I've got about 20 LXCs and a couple of VMs running Windows server and MAC OS, but want to add a few more for windows 11 development etc.

I have to say I'm very happy having made the move from discrete hardware platforms to virtualisation, it's working out far better than I hoped....but I need to look at the hardware for my next phase.

Currently I am on an old X99 motherboard, and my short term goal is to try and max out the memory to 64GB as that seems to be my immediate limiting factor, though more cores would also be very much the way I also want to go.

My goal is to use a single server, as I want to reduce my Kwh usage for my home, and consolidating has helped to do that already, but I'd love to move to a lower TDP CPU and cut that usage even further, but keep a high core count.

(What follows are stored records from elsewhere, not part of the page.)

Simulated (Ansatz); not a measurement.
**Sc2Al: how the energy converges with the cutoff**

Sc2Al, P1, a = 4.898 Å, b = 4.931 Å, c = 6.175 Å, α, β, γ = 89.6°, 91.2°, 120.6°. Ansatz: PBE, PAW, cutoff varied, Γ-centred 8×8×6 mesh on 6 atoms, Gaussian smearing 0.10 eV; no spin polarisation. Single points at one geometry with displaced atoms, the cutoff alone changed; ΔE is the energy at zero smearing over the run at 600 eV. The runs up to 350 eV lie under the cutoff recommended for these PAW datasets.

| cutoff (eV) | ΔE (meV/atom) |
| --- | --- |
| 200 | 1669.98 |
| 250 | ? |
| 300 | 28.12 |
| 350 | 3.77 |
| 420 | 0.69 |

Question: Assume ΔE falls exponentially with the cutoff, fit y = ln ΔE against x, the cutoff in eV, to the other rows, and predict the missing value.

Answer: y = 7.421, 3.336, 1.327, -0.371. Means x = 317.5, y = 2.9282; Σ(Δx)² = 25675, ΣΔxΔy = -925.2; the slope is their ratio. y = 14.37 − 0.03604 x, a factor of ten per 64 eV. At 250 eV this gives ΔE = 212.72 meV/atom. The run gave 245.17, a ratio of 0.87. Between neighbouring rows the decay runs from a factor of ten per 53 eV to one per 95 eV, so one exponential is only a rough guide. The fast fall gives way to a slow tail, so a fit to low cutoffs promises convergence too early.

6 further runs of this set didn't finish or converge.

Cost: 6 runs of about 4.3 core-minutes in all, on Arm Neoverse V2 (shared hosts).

I'm thinking intel CPU with onboard graphics, I only have limited need for video encoding (mostly Frigate) and I also have a USB coral so hardware passthrough of a full blown video card isn't really somewhere I want to go, also it helps to reduce the power consumption that way as well.

Now the bigger question is about storage management. I have 5 x 2TB nvme drives using zfs2-0 so need a system with a lot of PCI lanes, and either plenty of M.2 support on board, or where I can use bifurcation. I also have 5 SATA drives, but adding that support through PCIE is easy enough if there aren't enough sockets on board, I have 5 drives currently including a pair of SSD mirrored I use as the proxmox OS drives.

Modern enthusiast or home build PCs seem to have very few PCIE slots, and bifurcation is a bit of a minefield still. I'd probably stick with DDR4 as well, just to keep the costs down, but probably want to up my current 32GB to 128GB.

So what is everyone using to build with for new servers today? Are you using intel Z90 motherboards, or at least something using socket 1700.
How are you handling larger numbers of nVME drives, in future I may want to ad a few more to expand from 5 to 7 or 8.
What is your experience with low power CPUs with onboard graphics from intel.

Or is AMD the better platform now? They don't seem to look for on chip graphics so much which is why I was looking more to intel, and again AMD don't focus much on low power parts either.

I will stick a budget on here, let's say £1000 to include, motherboard, CPU, RAM

I know I'm putting all my eggs in one basket hosting everything on a single PC, but I do have a cold standby machine with proxmox on I can get up and running in an emergency with the key VMs I backup offline, so I'm not completely without a failure strategy...just don't want to over invest as a home lab user.

So what are the current trends and recommendations?
 
With those constraints (wanting to reduce Kwh usage), I'd probably look at something like this:
  • ASRock B550M Pro4 motherboard (link)
    • Cheap, has 6x SATA ports, 2x NVMe slots, and does ECC ram + PCIe bifurcation
  • Ryzen 5950X CPU
    • 16 cores, fairly efficient
  • 4x 32GB UDIMM ECC ram sticks
    • Preferably 3200MTs or better
  • be quiet! Dark Rock Slim cpu cooler
    • Works fine for the Ryzen 5950X
  • be quiet! Pure Base 500 Black ATX case
That's pretty much a copy of mine, except I'm using 4x 16GB Kingston UDIMM sticks (64GB total). You'd need to figure out an appropriate power supply as well. Didn't include one above because I've added an overkill one to mine for an Nvidia graphics card. ;)

You'd probably want to throw in some kind of entry level graphics card too, for initial setup purposes and/or just to have a console available when needed.

That specific ASRock motherboard supports PCIe bifurcation on the first PCIe slot (the x16 one), so you'd be able to add something like an ASRock Hyper Quad m.2 card: https://www.asrock.com/mb/spec/product.asp?Model=HYPER QUAD M.2 CARD

I haven't personally tried that Hyper card out though, as I'm using the primary PCIe slot for an Nvidia graphics card instead. ;)


Chucking the above part list into scan.co.uk gives about £900, so looks pretty on target.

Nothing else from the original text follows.